760D.61/1256: Telegram
The Ambassador in the Soviet Union (Steinhardt) to the Secretary of State
[Received March 11—12:34 a.m.]
268. My 266, March 9, 9 p.m. The Swedish Minister, whom I met at the theater tonight,95 informed me in strict confidence that the Finnish delegation had again seen Molotov, Zhdanov and General Vasilevsky for 2 hours last night96 but had failed to obtain any modification of the Soviet [demands] which in addition to those [in] my telegram under reference included in the construction by Finland of a railroad across the waist of Finland from the Soviet border to the Gulf of Bothnia. A further meeting took place this morning97 with the same Soviet representatives who were even more adamant. Stalin was not present at either meeting.

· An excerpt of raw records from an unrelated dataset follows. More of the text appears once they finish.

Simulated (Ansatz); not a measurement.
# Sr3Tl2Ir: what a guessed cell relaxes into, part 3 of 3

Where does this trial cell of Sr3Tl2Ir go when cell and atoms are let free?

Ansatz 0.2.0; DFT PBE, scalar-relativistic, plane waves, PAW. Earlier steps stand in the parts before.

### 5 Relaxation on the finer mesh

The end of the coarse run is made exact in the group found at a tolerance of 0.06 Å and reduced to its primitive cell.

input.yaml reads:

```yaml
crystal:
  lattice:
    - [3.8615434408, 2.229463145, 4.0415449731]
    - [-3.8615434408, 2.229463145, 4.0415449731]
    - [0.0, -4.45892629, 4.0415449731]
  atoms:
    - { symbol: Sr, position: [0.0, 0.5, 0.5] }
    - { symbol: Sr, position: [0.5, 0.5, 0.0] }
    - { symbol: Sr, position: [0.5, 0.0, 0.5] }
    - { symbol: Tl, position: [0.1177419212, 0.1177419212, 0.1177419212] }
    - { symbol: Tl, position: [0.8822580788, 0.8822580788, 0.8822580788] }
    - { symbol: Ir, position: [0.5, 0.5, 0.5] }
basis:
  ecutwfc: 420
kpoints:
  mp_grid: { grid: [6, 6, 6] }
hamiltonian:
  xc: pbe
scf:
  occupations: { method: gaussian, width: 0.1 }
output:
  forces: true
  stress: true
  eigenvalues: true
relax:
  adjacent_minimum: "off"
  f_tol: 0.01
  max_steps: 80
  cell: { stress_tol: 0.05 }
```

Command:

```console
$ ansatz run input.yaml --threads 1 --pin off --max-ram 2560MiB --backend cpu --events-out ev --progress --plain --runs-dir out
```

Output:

The Swedish Minister added that he understood the British and French are now preparing for active intervention in Finland and that Great Britain and France, as reported by our Legation in Stockholm, have set the deadline for Finnish acceptance or rejection of the Soviet terms at March 12. He stated in this connection that the Soviet representatives, who presumably had been informed by the Finns of the prospect of Anglo-French intervention, had professed to regard it as a bluff.
The Minister told me that he had telegraphed his Government at 4 p.m. today requesting authorization to call on Molotov tomorrow morning and to inform him that: (a) it had been his understanding, and that of his Government on the basis of a written memorandum from the Soviet Government at the time the visit of the Finnish delegates was arranged, that aside from Hango, the Karelian Isthmus and the shore of Lake Ladoga, no other major demand would be presented; (b) in the opinion of the Swedish Government the British and French were not bluffing; (c) while the Swedish Government had gone on record as being opposed to the [transit] of English and French troops to Finland, public opinion in Sweden was rising to the point where the replacement of the present Government, headed by one by Sandler98 which would permit such transit, could not be excluded.